Senate May Vote Publicly On Real- Time Transmission Of Election Results — Ningi
Former Deputy Majority Leader in the Senate, Bauchi Central, Abdul Ningi, said on Monday that the Senate could adopt votes and proceedings on the electronic transmission of election results publicly amid ongoing controversy over the issue.
Former Deputy Majority Leader in the Senate, Bauchi Central, Abdul Ningi, said on Monday that the Senate could adopt votes and proceedings on the electronic transmission of election results publicly amid ongoing controversy over the issue.
Ningi spoke on Channels Television’s Politics Today programme ahead of today's emergency plenary session, following ongoing debates over the e-transmission of election results after the Electoral Act amendment bill passed the third reading at the Senate.
On whether it was possible for the voting process at the Senate to be made public to enable Nigerians know which senator voted for or against the real-time transmission of election results, Ningi said, “I think it’s possible. It depends on the presiding officer because the law provides that.
“You can stand up and say, ‘I, Ningi, I accept e-transmission in real time.’ I sit down. It’s recorded every other senator, and that is the only way we need to move forward.
“One thing that is very important is that the votes and proceedings have not been captured. So tomorrow, we need to look at what the votes and proceedings captured are. Is it a transfer?
“There was a motion for amendment by Manguno, and then the question was put. Who asked the question? Why was the question raised?
“Was it discussed? It is important that when you bring a motion on something that you have no idea of, one of the reasons why maybe people are not so happy is that the Senate President should have asked us as a committee, ‘Please, educate us on this issue that this Moguna has raised,”
Not ‘Party Affair’
Ningi however, stated that the issue was not about one political party or the other.
“I’m here, and I’m telling you with all sense of responsibility that this is not a party thing. It has never been seen as a party thing up to the moment we went into the committee of the whole.
“If tomorrow the Senate President decides to say, ‘Is it transfer or transmission, and the gavel was sealed on transfer. They (the majority) have their way,” he said.
He, however, expressed disgust over what he described as the blanket condemnation of the Senate “in its entirety” over the matter.
“I feel so sad and outraged myself when I see the condemnation across this country condemning the Senate in its entirety. And that’s why for us, we need to tell the story.
“And I can tell you 98 per cent of the senators are in agreement with the submission made by the House. I don’t know how they are trying to make it a party affair. I don’t think so.
“As I told you, APC governors have presented their submission, PDP…, and they are all saying e-transmission,” Ningi stated on the programme.
Protest
The Senate has come under severe fire since February 4, 2026, when it passed the Electoral Act 2022 (Repeal and Reenactment) Amendment Bill 2026 through the third reading, disapproving the proposed amendment to Clause 60, Subsection 3, of the bill, which sought to make the electronic transmission of election results mandatory.

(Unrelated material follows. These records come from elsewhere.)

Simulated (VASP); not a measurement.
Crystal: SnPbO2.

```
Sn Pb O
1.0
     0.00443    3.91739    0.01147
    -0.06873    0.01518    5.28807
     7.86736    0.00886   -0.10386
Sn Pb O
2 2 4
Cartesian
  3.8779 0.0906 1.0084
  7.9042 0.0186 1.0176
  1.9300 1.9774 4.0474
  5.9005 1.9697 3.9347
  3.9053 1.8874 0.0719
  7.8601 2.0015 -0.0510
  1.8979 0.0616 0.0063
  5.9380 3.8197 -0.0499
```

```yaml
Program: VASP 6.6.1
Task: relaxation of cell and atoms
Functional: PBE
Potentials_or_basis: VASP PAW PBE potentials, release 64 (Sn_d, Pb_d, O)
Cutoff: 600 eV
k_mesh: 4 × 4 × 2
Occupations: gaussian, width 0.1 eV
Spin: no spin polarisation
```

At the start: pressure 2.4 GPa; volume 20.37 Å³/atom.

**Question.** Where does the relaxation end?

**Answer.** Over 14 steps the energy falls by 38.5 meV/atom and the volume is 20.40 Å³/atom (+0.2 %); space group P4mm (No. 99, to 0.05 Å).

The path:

The rejected provision would have required presiding officers of the Independent National Electoral Commission, INEC, to electronically transmit results from each polling unit to the IREV portal in real time, after the prescribed Form EC&A had been signed and stamped by the presiding officer and countersigned by candidates.
The Senate, instead, adopted the existing provision of the Electoral Act, which states that “the presiding officer shall transfer the results, including the total number of accredited voters and the results of the ballot, in a manner as prescribed by the Commission.”
Senate President Godswill Akpabio had, at a book launch at the weekend, explained that electronic transmission of results remains permissible, but the phrase “real time” was removed from the provision.
“All we said during the discussion was that we should remove the word ‘real-time’ because if you say real-time, then there is a network or grid failure, and the network is not working, when you go to court, somebody will say it ought to have been real-time. That was all we said,” he stated.
Protesters, including the 2023 presidential candidate of the Labour Party, converged on the entrance of the National Assembly in Abuja on Monday, for the “Occupy National Assembly” protest.
The demonstrator insisted that the lawmakers must be clear by including the phrase “real-time electronic transmission” in the proposed amendment.